Lesaka Technologies expects its earnings to rise by about 40% in the 2026 financial year, the financial technology (fintech) operator said on Thursday.

The JSE- and Nasdaq-listed company, formerly Net1 UEPS Technologies, consists of two divisions: a merchant unit; and a consumer segment. The consumer unit focuses on products such as unsecured credit, transactional banking, microinsurance and value-added services through the EasyPay platform.

The group reaffirmed its earnings guidance for the current 2025 fiscal year as it reported results for the third quarter to March, while also disclosing expectations for 2026.

Lesaka chairperson Ali Mazanderani said: “I am pleased that we have delivered on our guidance for the quarter and can reaffirm [financial year] FY2025 full-year guidance. We are providing revenue and net revenue guidance, and projecting positive net income, for FY2026.”

He said at the midpoint of these measures this implied a 23% growth in net revenue and a 42% growth in group adjusted earnings before interest, tax, depreciation and amortisation (ebitda) year on year.

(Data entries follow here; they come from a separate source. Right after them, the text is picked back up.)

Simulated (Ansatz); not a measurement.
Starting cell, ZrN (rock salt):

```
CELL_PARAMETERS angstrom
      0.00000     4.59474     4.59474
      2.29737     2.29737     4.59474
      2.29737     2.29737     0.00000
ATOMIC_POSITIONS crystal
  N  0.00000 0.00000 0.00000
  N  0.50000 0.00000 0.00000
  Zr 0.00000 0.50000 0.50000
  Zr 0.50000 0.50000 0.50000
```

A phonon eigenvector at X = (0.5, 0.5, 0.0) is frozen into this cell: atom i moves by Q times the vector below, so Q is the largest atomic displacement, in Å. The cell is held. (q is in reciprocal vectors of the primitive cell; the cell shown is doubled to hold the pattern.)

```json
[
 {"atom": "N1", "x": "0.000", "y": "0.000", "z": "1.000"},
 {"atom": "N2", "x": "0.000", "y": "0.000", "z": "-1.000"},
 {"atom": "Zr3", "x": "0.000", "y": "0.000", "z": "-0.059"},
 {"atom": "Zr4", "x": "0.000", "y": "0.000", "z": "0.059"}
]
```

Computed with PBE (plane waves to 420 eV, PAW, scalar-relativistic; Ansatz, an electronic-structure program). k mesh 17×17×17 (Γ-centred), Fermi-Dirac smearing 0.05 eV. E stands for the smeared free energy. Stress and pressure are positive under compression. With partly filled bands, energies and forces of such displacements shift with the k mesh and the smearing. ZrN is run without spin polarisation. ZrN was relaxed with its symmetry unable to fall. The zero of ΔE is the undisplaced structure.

For the year to end-June 2025, the group expects revenue of between R10bn and R11bn and group adjusted ebitda of between R900m and R1bn.

For 2026 the company expects to report revenue between R11.4bn and R12.2bn, an 11% increase at the top end of the guidance. Net revenue is seen at between R6.4bn and R6.9bn, while group adjusted ebitda is expected between R1.25bn and R1.45bn, 45% higher at the top end.

This comes as the group reported revenue of R2.5bn ($135.7m) for the quarter — at the midpoint of its revenue guidance − and compared with R2.6bn a year ago.

For the first nine months of the current year Lesaka’s revenue was $428m (R7.82bn).

The group, however, reported operating income of R10.9m for the period, lower than the R15m in the year-earlier period, due to the inclusion of R42.3m one-off transaction costs.

Group adjusted ebitda was up 29% to R183.3m.

Revenue for the consumer division increased 32% in local currency to R445.8m, with segment-adjusted ebitda up 65% to R117.1m.

In the merchant business, revenue fell 10% in local currency to R1.9bn, with segment-adjusted ebitda up 7% to R149.9m.